I know what you're wondering. You're wondering how much more I can ring out of the Beauty and the Beasts post I put up on 2nd May and referred back to again on 12th May.
You're wondering how someone so seemingly fluid in thought has the nerve to waste your time by chopping on about monsters again.
You're wondering how someone so seemingly infallible is so frightened of the opening 10 minutes of Carry on Screaming he can't bear to watch it. You're wondering how someone so seemingly flawless is even more terrified of balloons than he is of the aforementioned film. You're wondering what any of this has to do with anything.

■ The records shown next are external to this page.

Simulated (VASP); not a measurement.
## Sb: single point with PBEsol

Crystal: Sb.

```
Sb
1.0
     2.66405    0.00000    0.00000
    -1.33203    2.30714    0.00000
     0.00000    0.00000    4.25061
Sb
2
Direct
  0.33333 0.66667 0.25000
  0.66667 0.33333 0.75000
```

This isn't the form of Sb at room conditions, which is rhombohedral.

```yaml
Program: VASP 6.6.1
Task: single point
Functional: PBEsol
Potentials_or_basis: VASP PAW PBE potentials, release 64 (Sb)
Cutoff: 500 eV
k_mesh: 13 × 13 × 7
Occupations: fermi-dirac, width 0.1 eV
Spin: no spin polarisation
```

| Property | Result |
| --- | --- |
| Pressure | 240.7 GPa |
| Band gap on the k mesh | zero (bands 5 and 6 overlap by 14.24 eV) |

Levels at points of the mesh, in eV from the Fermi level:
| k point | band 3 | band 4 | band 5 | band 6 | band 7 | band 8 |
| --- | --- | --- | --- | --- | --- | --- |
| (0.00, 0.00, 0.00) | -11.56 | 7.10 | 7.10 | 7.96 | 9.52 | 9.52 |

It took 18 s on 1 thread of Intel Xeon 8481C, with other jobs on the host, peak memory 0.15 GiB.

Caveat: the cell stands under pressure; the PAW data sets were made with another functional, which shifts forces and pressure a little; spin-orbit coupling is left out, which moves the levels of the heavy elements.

Because as the night and the moon and the stars give up their space for day, I stop in silence to watch the fishing boat pull slow across the sea. And old, half forgotten and half drowned dreams resurface, tugging my memory, begging for life and I'm dazzled by the speed and strength of their recovery. I'm haunted by her face and words I never got to whisper but now I realise the clouds are getting dark and the chill is getting crisper. All the while I stand on the bay in the rain, restlessly waiting for the boat to sail again. One persistent thought bobs up once more and carries through my mind as driftwood carries to the shore: wouldn't it be quite good if a big sea monster ate all them boats up?
There, much clearer isn't it?
So that children, is why monsters are so good. I look at my own personal demons, balloons and the opening 10 minutes of that film and I wouldn't be without those fears, not for a minute. Actually thinking about it, of course I'd prefer to live without them, who wants to be terrified of telly and parties? It's stupid.